Tuesday, February 17, 2009

Porcine Canticle No. 1



Then a bit of money appears and one can do a little shopping. Never before had I understood the third-world vision of the American grocery store, the Allen Ginsberg vision of its technicolored, lysergic acid plenty until last week when we visited the emporium of detritus and rediscovered the cornucopia of American food distribution. So many shapes and colors! So many textures! Butter leaf lettuce! Gala apples! White button mushrooms! Just looking at the food arrayed under the lights was a filling meal.

After a careful appraisal of the rising costs of food (generic brand pasta at $1.25 per pound, a 25% increase in price from six months ago) we opted for russet potatoes, yellow onions, carrots, dried beans, pearl barley, green cabbage, eggs, and milk. From the shelves of the meat department I managed to scrounge remaindered beef chuck roast, beef spare ribs and pork loin -- none of which was more than $2.99 per pound. Compared to the usurious cost of bacon these days ($5/lb) one would be a fool to pass up a nicely marbled chuck roast or svelte pork loin for nearly half the price.

After a bit of inquiry, it was decided that Ms Vidal preferred a roast pork loin over beef. The next night, after returning from a day of manual labor, tired from my efforts, yet wanting to pour love into my woman's life in the form of food, I prepared the old standby -- Roast Pork Loin in Herbed Salt.

This is a variation on a dish I learned years ago from my mother. It's quick and easy and almost fool proof. In essence, you rub a pork loin in chopped herbs and salt and cook it at 400° for an hour. I believe the original recipe called for sage. I use whatever is handy. Given the enormous rosemary bush in our neighbor's yard, I crushed rosemary with garlic, a bit of lemon juice, butter and kosher salt in a mortar and pestle. As an experiment, I jammed the knife sharpener down the length of the two loins and stuffed the herbed and salted butter into the loin -- envisioning some specie of pork Kiev. That didn't work. The butter melted out and left the herb stuffing a little trop vegetal, but delicious none the less.

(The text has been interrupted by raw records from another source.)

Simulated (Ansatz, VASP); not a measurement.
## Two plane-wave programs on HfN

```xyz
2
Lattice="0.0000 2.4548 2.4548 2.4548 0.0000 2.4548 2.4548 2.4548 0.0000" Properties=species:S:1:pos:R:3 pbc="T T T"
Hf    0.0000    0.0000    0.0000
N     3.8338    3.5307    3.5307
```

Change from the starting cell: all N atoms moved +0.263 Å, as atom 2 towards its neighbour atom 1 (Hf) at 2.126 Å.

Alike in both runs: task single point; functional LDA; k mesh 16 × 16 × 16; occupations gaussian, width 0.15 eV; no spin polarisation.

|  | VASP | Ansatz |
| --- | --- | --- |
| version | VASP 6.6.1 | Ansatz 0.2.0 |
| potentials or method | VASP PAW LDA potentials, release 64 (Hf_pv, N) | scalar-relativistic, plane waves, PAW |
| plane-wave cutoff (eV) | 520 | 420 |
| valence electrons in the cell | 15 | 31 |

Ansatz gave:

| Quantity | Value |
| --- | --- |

The basic recipe is to grind sage, kosher salt and olive oil into a rudimentary pesto and spread that over the loin. Copious amounts of olive oil are a very nice touch if you can afford it. Then fire it into a heated 400° oven for one hour.

For our dinner, I mixed potatoes with garlic, butter and rosemary and cooked them in the same dish as the pork loins. The potatoes came out a little underdone and the water they released accumulated in the casserole, submerging the lower portions of the loins. While it didn't quite have the usual color, the pork was extremely tender and enough of the potatoes were crispy to fill two plates. In the future I'll cook the pork and the potatoes separately.

Normally I serve the roast plain, but to experiment I made a quick sauce for the pork. I mixed Kelchner's hot mustard with added horseradish, James Keller and Son Dundeee Three Fruits Marmalade, and some cheap apricot jam in equal doses and spooned a little glob onto each slice of pork. Hot, sweet, fruity, delicious.